Starting up the AdminServer on Oracle WebLogic Server 11g hung indefinitely at the log entry "Initializing self-tuning thread pool". There was planned maintenance on the network, so we suspect it may (or may not) have been related to that.
This is the snippet from the output of startWebLogic.sh:
. . . <Aug 24, 2019 3:55:50 AM EDT> <Notice> <WebLogicServer> <BEA-000395> <Following extensions directory contents added to the end of the classpath: /u01/app/oracle/admin/aserver/soa_domain/lib/CSFUtil.jar> <Aug 24, 2019 3:55:51 AM EDT> <Info> <WebLogicServer> <BEA-000377> <Starting WebLogic Server with Java HotSpot(TM) 64-Bit Server VM Version 24.161-b13 from Oracle Corporation> <Aug 24, 2019 3:55:52 AM EDT> <Info> <Management> <BEA-141107> <Version: WebLogic Server Temporary Patch for BUG29800003 Mon May 20 03:48:59 PDT 2019 WebLogic Server 10.3.6.0.190416 PSU Patch for BUG29204678 Mon Feb 4 02:06:33 PST 2019 WebLogic Server Temporary Patch for BUG14339868 Thu Jun 27 00:39:43 CDT 2013 WebLogic Server 10.3.6.0 Tue Nov 15 08:52:36 PST 2011 1441050 > <Aug 24, 2019 3:55:57 AM EDT> <Info> <Management> <BEA-141227> <Making a backup copy of the configuration at /u01/app/oracle/admin/aserver/soa_domain/config-original.jar.> <Aug 24, 2019 3:55:58 AM EDT> <Notice> <WebLogicServer> <BEA-000365> <Server state changed to STARTING> <Aug 24, 2019 3:55:58 AM EDT> <Info> <WorkManager> <BEA-002900> <Initializing self-tuning thread pool>
At that last line, it would hang. Forever.
No additional information is provided.
We checked and confirmed all of the following; none helped with the issue:
- Confirmed using the nc command that connectivity to other hosts, such as the database server and second administration server was fine.
- Confirmed no OS load issues, neither CPU nor I/O, by checking top, vmstat, and iostat.
- Deleted boot.properties and started the AdminServer directly using startWebLogic.sh.
- Verified that "-Djava.security.egd=file:///dev/./urandom" is already set.
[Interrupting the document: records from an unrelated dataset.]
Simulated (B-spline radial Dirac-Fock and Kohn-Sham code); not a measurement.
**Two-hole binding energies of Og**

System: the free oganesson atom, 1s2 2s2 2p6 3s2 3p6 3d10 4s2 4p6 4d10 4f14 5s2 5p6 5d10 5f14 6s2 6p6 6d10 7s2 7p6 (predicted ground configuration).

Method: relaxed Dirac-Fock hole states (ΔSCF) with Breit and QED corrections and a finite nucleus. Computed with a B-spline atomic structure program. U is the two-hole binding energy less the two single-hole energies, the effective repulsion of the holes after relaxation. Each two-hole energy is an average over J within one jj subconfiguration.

- Since the binaries resided on NFS, checked and found no NFS errors in the OS logs and copied a 300 MB file in and out of NFS to local storage (took under 1 second).
- Cleared the ~/tmp and ~/cache folders on the AdminServer.
- Cleared the entire ~/data folder on the AdminServer.
- Added "securerandom.source=file:/tmp/big.random.file" to java.security.
- Changed the listen address "<listen-address>localhost</listen-address>" in config.xml to use localhost instead of the server hostname.
- Removed the Oracle Unified Directory external authentication provider to from config.xml.
As noted, there was some major planned network maintenance going on, so we anticipated issues related to that.
What was the issue in the end?
A problem with the DNS server.
Once that was resolved, everything was fine.